Contributory liability for copyright infringement requires two elements: (1) knowledge of the copyright infringing activity, and (2) substantial participation, i.e., inducement, cause, or material contribution, to the infringing conduct of another. Id. at 1162. For example, a sponsor who arranges audiences may be contributorily liable for an artist's illegal performance of copyrighted compositions. See Gershwin Publishing Corp., 443 F.2d at 1159. This liability arises, not from formal power, but from the sponsor's knowledge of the violations, direction of the programming, and position to police the infringing conduct.

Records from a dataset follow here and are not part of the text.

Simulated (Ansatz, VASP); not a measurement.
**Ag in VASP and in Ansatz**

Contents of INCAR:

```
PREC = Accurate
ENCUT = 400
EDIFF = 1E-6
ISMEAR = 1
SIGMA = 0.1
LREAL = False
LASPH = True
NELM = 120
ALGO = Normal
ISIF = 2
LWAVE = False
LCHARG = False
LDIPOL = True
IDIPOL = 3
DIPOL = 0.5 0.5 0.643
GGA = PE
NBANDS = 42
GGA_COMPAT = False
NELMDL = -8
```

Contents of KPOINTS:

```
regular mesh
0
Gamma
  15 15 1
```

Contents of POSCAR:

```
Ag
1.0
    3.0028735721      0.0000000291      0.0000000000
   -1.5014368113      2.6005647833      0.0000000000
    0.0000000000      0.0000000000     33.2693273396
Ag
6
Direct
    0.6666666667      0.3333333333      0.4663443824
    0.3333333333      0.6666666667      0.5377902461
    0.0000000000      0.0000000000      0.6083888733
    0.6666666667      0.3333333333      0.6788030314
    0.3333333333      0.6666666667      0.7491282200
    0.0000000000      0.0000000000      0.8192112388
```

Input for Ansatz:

The complaint plainly alleges the first element, knowledge. However, unless the complaint also alleges that defendants exercised any control over the vendors, there can be no contributory infringement. Demetriades v. Kaufmann, 690 F. Supp. 289 (S.D.N.Y. 1988) (Something deriving from one's substantial involvement is needed) (citing Restatement (Second) of Torts § 876(b) (1977)). At most, one can infer from the complaint that defendants provided a safe haven and clientele seeking "bargain basement" prices. Contrary to plaintiff's argument, nothing in the complaint suggests that defendants promoted, advertised, and encouraged the sale of counterfeit products, or protected the identity of the infringers. Although they did not affirmatively cooperate with the police, defendants did not prevent enforcement actions from taking place, as plaintiff argues.

Merely renting booth space is not "substantial participation" in the vendors' infringement activities. Defendants were not in the business of directing vendors' actions by telling them, or even suggesting to them, what and when and how and to whom to sell. Cherry Auction's so-called "role" would have been the same if vendors rented the space to just sit on. There is no way to infer from the complaint that Cherry Auction acted in concert with the vendors to accomplish the common purpose or plan of selling counterfeits. Any "participation" was passive, at most, and not nearly "substantial" enough to warrant defendants the label of joint tortfeasors.

The second claim for contributory copyright infringement thus falls to the ground.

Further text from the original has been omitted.